This study of the regulation of sexuality in the Qing dynasty explores
the social context for sexual behavior criminalized by the state,
arguing that the eighteenth century in China was a time of profound
change in sexual matters. During this time, the basic organizing
principle for state regulation of sexuality shifted away from status,
under which members of different groups had long been held to distinct
standards of familial and sexual morality. In its place, a new regime of
gender mandated a uniform standard of sexual morality and criminal
liability across status boundaries--all people were expected to conform
to gender roles defined in terms of marriage.

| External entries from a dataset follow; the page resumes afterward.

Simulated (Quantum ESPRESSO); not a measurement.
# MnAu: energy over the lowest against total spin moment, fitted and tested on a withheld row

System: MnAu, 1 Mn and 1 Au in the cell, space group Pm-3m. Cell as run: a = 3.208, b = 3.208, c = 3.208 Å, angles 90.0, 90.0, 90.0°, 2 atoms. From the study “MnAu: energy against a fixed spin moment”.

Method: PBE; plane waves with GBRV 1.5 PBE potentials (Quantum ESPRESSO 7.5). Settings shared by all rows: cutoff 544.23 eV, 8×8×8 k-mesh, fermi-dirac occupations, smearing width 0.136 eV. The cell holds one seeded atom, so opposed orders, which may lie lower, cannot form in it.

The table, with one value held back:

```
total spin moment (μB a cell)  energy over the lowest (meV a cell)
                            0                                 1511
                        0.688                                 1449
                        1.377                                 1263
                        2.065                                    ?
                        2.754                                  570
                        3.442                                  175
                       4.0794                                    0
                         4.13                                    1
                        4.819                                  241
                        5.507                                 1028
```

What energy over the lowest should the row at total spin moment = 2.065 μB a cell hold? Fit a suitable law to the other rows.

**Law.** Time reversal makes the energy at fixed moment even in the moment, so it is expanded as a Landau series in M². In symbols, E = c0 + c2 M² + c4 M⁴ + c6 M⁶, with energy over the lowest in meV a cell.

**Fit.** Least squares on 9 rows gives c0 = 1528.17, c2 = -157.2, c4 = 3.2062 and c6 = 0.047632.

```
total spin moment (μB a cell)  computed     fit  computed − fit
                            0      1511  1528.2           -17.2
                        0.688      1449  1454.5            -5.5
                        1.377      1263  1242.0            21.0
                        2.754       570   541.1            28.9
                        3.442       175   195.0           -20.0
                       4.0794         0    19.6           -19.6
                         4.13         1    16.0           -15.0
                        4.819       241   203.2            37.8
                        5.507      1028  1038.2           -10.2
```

This shift in the regulation of sexuality, manifested in official
treatment of charges of adultery, rape, sodomy, widow chastity, and
prostitution, represented the imperial state's efforts to cope with
disturbing social and demographic changes. Anachronistic status
categories were discarded to accommodate a more fluid social structure,
and the state initiated new efforts to enforce rigid gender roles and
thus to shore up the peasant family against a swelling underclass of
single, rogue males outside the family system. These men were demonized
as sexual predators who threatened the chaste wives and daughters (and
the young sons) of respectable households, and a flood of new
legislation targeted them for suppression.
In addition to presenting official and judicial actions regarding
sexuality, the book tells the story of people excluded from accepted
patterns of marriage and household who bonded with each other in
unorthodox ways (combining sexual union with resource pooling and
fictive kinship) to satisfy a range of human needs. This previously
invisible dimension of Qing social practice is brought into sharp focus
by the testimony, gleaned from local and central court archives, of such
marginalized people as peasants, laborers, and beggars.